5. On 23 May 2014 the applicant company lodged a constitutional complaint against the Administrative Court’s decision. It argued that if the reasons given by the Administrative Court were to be accepted, judicial review would only be available to those transport companies which obtained an approval of their proposed itinerary schedule and therefore satisfied the statutory conditions for applying for a transport permit. That view placed the applicant company in an impossible situation because, without having its schedule approved, it could not even apply for a transport permit, and hence could not obtain a decision which could be challenged before judicial authorities.

6. On 10 September 2014 the Constitutional Court declared inadmissible the applicant company’s constitutional complaint finding that the case did not raise any constitutional issue.

7. Before the Court the applicant company complained, relying on Article 6 § 1 of the Convention, that the Administrative Court’s decision to declare its action for judicial review inadmissible had deprived it of access to a court. It argued that the refusal of the Croatian Chamber of Economy to approve its itinerary schedule, which it could not challenge before judicial authorities, had directly affected its right to obtain a transport permit and to carry out its business activities.

THE COURT’S ASSESSMENT

8. The Court notes that this complaint is not manifestly ill-founded within the meaning of Article 35 § 3 (a) of the Convention or inadmissible on any other grounds. It must therefore be declared admissible.

9. The general principles concerning the right of access to a court have been summarised in Zubac v. Croatia [GC], no. 40160/12, §§ 76-79, 5 April 2018. In particular, Article 6 § 1 secures to everyone the right to have a claim relating to his civil rights and obligations brought before a court (ibid., § 76). That right is not absolute but may be subject to limitations that do not restrict or reduce the access left to the individual in such a way or to such an extent that the very essence of the right is impaired (ibid., § 78).

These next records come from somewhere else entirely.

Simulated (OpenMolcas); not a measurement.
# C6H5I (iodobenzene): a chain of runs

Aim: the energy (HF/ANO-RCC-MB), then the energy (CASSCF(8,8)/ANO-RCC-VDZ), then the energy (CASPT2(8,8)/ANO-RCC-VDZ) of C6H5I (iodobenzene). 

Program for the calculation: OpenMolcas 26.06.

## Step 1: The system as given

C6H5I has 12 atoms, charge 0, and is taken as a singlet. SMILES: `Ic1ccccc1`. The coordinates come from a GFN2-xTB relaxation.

10. The Government argued that the applicant company could have exercised its access to court in two ways:

- by, as suggested by the Administrative Court, bringing an action for judicial review against the decision whereby the relevant Ministry had granted a transport permit to the other, competing, company whose schedule had been approved (see paragraphs 3-4 above), or

- by applying for a transport permit even though its itinerary schedule had not been approved. If the relevant Ministry would have denied the permit, the applicant company could have brought an action for judicial review against the Ministry’s decision.

11. The Court first refers to the High Administrative Court’s judgment no. Usž-2066/15 of 26 November 2015, delivered in a case raising similar factual and legal issues as the present one.

12. In that case the first-instance administrative court, advancing similar reasons as the Split Administrative Court in the present case (see paragraph 4 above), declared inadmissible an action for judicial review whereby the plaintiff (a transport company) challenged the lawfulness of the proceedings for harmonisation of itinerary schedules conducted before the Croatian Chamber of Economy.

13. On appeal, the High Administrative Court held that even though the Croatian Chamber of Economy in the harmonisation proceedings was not adopting a decision in the form of an administrative act, it nevertheless decided on the right of the plaintiff because the companies whose itinerary schedules were not approved could not obtain a transport permit. Consequently, the plaintiff should have had a possibility to obtain judicial review of lawfulness of acts of the Croatian Chamber of Economy, which it had not had. The High Administrative Court therefore quashed the first instance decision and remitted the case.

14. In view of the High Administrative Court’s findings and having regard to its own case-law (see, mutatis mutandis, Pudas v. Sweden, 27 October 1987, §§ 36-38, Series A no. 125A), the Court considers that the proceedings before the Croatian Chamber of Economy indeed concerned the determination of the applicant company’s “civil rights and obligations” and that Article 6 § 1 of the Convention is therefore applicable. In particular, under Croatian law granting a transport licence (including the decision to approve or refuse itinerary schedules by the Chamber of Economy) was subject to certain clearly defined statutory criteria and did not depend on unfettered discretion of the relevant authorities. The right to a transport permit was therefore an actual right recognised in domestic law (see Pudas, cited above, §§ 31 and 34, and, by converse implication, Ladbrokes Worldwide Betting v. Sweden (dec.), no. 27968/05, 6 May 2008).

15. The High Administrative Court’s judgment likewise implies that if actions for judicial review by transport companies against a refusal of the Croatian Chamber of Economy to approve their itinerary schedules are declared inadmissible, they have no other means of challenging such refusal before judicial authorities. This means that the Government’s arguments that the applicant company had access to court (see paragraph 10 above) must be dismissed.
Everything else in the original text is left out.